Our picture shows a jovial man. His name is Kai Johan Jiang, a Chinese man from Hong Kong. He’s the founder/manager and main shareholder of Modern National Energy Holdings Ltd, a Chinese company which is the main shareholder of National Electric Vehicle Sweden AB (NEVS), a new Swedish company which is the new owner of Saab Automobile AB, the Swedish carmaker. NEVS will start a totally new business, it will not deal with the supply of parts to old Saab owners. Another company has this task. NEVS will have a different activity, totally dedicated to electric mobility.
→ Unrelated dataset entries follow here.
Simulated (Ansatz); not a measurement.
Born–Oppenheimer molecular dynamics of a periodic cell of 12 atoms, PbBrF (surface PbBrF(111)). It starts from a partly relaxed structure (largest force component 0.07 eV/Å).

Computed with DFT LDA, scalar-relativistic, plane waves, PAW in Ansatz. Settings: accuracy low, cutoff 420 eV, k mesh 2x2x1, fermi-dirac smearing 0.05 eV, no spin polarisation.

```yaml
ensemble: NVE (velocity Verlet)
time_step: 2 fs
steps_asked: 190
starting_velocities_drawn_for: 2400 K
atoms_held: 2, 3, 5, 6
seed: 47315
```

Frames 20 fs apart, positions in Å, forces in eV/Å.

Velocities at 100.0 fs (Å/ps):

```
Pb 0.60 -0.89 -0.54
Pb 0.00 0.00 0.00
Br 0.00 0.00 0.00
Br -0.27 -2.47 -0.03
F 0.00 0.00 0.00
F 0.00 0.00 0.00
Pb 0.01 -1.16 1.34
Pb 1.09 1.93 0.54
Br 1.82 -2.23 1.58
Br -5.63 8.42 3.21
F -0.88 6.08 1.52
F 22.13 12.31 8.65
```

That is new to Saab, which has never sold an electric car before, and it’s also new to the new manager, who has no experience at all in car manufacturing. Then he doesn’t have any rights to Saab’s newest models, the 9-4 and 9-5. Those cars used platforms licensed from GM which were not part of the deal. Mr Kai Johan Jiang only owns rights to the 9-3 platform, and a new chassis which Saab was working on, known as Phoenix, but nobody how advanced it is. So for now, the only plan is to launch a new product based on the old 9-3 platform. That one was unveiled with the Opel Vectra at the Geneva motor show in March 2002. It was pretty good by then, but it’s getting old now. Worse than that, it was not designed to accommodate a large and heavy battery pack.
We may be confident that engineers will find solutions to all problems, but we can’t expect the resulting car to be as sharp as it could have been if they had started with a clean sheet of paper. We may also take notice of Sweden’s social model, with high wages and high taxes on businesses. This is not the place for low-cost manufacturing. Yet, there’s a new carmaker that won’t build anything but EVs, so those are good news. National Electric Vehicle Sweden is expected to unveil its first model within 18 months.